Wednesday, July 15, 2015

Review- Band Of Horses w/ Neil Young + Promise Of The Real @ DTE Energy Music Theatre in Clarkston, MI on July 14, 2015

Band Of Horses w/ Neil Young + Promise Of The Real @ DTE Energy Music Theatre in Clarkston, MI on July 14, 2015

Cross another one off of my bucket list. We are living in the twilight of the gods, when the elder statesmen of Rock And Roll are eligible for social security benefits yet continue to draw larger crowds than new bands. There is a lesson in there somewhere but that's a discussion for another time. For reasons that elude me I have never seen Neil Young in concert before. I would either forget about it or no one else wanted to go or I was broke. It was as if the cosmos itself conspired against me. I vowed to myself to never let it happen again after missing him the last time he rolled through town, and it took another three years for him to return to Detroit.

DTE Energy Music Theatre, or Pine Knob as it was called until 2001, is an outdoor amphitheater 30 or so miles north of the city in an area which was the boonies when I started going to shows in the '80s but is now stripmall and chain city. “Allow another boulevard to claim a quiet country's insane” indeed. Outdoor shows are entirely dependent on the weather. The high was in the 70s, which is great, but it rained on and off until around the time Neil Young took the stage. Band Of Horses played to a damp crowd. They were tolerable and enjoyable to a degree.

 Neil Young took the stage at 8:46 after two people dressed like farmers walked around the stage for a few minutes, acting like they were spreading seeds and watering flowers. He opened the set solo, playing piano and harmonica on After The Gold Rush. He changed one of the lines from Look at Mother Nature on the run in the nineteen seventies to Twenty first century. Heart Of Gold was done on acoustic guitar and harmonica, ditto Long May You Run. Old Man sounded great, with Neil's voice sounding really strong on the chorus. Mother Earth (Natural Anthem) rounded out the solo set, this one played on some kind of organ.

Promise Of The Real are Neil's backing band. Willie Nelson's sons provided great backing vocals and they played their asses off. Out On The Weekend was the third of four songs from the classic Harvest album to be played tonight. Unknown Legend, From Hank To Hendrix, and Harvest Moon were an unlikely trio from 1992's Harvest Moon that worked well with the crowd. Wolf Moon was the first song off of the new album played tonight. The band ended up playing seven of the nine songs off of the freshly minted The Monsanto Years album.
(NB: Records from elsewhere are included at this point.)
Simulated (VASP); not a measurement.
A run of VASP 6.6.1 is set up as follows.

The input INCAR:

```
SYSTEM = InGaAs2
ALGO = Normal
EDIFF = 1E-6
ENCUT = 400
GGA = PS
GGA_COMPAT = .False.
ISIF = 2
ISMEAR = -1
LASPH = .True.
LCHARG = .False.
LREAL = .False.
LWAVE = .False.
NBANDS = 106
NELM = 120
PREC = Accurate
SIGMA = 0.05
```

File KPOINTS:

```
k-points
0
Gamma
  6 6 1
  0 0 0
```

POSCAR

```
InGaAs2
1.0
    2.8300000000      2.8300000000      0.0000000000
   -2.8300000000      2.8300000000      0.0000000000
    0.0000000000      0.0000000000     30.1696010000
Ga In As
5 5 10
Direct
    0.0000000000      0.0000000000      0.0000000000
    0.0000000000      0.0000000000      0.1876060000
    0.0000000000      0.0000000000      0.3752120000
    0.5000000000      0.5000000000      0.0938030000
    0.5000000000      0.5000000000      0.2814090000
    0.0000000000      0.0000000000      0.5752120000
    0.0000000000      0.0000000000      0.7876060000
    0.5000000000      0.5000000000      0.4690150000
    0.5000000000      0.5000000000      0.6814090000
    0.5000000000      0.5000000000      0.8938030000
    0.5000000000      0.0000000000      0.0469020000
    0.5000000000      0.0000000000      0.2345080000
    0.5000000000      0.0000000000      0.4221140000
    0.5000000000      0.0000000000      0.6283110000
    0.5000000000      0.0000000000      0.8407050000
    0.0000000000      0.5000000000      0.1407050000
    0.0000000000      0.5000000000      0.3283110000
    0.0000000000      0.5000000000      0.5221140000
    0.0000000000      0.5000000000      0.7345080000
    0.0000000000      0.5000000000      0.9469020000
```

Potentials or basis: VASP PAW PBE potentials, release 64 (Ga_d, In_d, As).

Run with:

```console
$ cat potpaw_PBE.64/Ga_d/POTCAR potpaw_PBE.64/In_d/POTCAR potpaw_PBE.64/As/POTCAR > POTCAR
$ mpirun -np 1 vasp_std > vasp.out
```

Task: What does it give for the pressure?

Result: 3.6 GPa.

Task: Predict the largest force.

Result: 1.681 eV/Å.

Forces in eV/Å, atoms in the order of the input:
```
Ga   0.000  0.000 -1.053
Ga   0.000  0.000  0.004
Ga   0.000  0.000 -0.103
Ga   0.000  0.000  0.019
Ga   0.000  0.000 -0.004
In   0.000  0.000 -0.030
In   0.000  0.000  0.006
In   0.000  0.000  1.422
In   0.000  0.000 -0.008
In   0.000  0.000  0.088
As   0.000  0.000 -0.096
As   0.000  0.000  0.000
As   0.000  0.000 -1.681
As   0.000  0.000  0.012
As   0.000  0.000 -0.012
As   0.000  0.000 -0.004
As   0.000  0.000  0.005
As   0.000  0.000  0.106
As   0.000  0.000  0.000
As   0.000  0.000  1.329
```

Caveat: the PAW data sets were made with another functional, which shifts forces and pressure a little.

Words (Between The Lines Of Age) is a favorite of mine and sounded awesome. Bad Fog Of Loneliness was one of those deep cuts that I didn't dream would be played. Then came a trio of new songs: A Rock Star Bucks A Coffee Shop, People Want To Hear About Love, A New Day For Love. The live versions bury the studio versions and Neil sang them with incredible passion. While some people have dismissed his environmental and political stances on the new album it was visibly apparent how important all of these things are to him. The world really does seem to be standing at some kind of crossroads.

Cowgirl In The Sand showed that Neil Young is still one of the most badass guitarists on the planet, and the young bucks backing him were no slouches either. Workin' Man and Big Box are my favorites off of the new album and they sounded fantastic live. Everybody Knows This Is Nowhere sounded great. Monsanto Years and Love And Only Love rounded out the set proper.

The curfew at the venue is 11:00. Nearly every band avoids blowing it because there is a $1,000 per minute fine. I half figured that Neil would blow off the encore because of this, but Neil Young is more Rock and Roll than most. He said that this place will always be Pine Knob to him. Don't Be Denied blew my mind and I really hope that Time Fades Away receives a re-release that doesn't require me to plunk down $160 for a four LP set like the one that came out last fall. Roll Another Number (For The Road) was a fitting closer for such an herb friendly crowd. I have not seen a haze like that over the lawn in many moons. So Neil Young blew the curfew by ten minutes, resulting in a $10,000 fine. If that isn't flipping the bird I don't know what is. Two hours and twenty five minutes. Lawn seats were a reasonable $30.00. I am not sure what more anyone could want.

Dude, let's watch the show through our phones together.

I do have a gripe about the crowd, though. People are stupid with their cellphones. I saw many people playing with their phones incessantly, checking Facebook, texting, Snapchat...basically anything other than watching the show. I don't understand why anyone would pay money for a ticket and then stare at their phone. Take these two brotards who stood in front of us until we moved. They were fucking idiots. Couldn't go more than a minute without filming, taking a picture, checking a message, etc. Unbelievable. There was a type of ADD to them that made me want to punch them. The girl next to us ended up yelling at them. That got brotard B (on the right) to settle down mostly, although brotard A was expressing his God-given right to be an asshole and play on his phone throughout the show. Smartphones have ruined concertgoing along with moviegoing. I do snap a few quick pix but never with a flash and never for every minute of every song.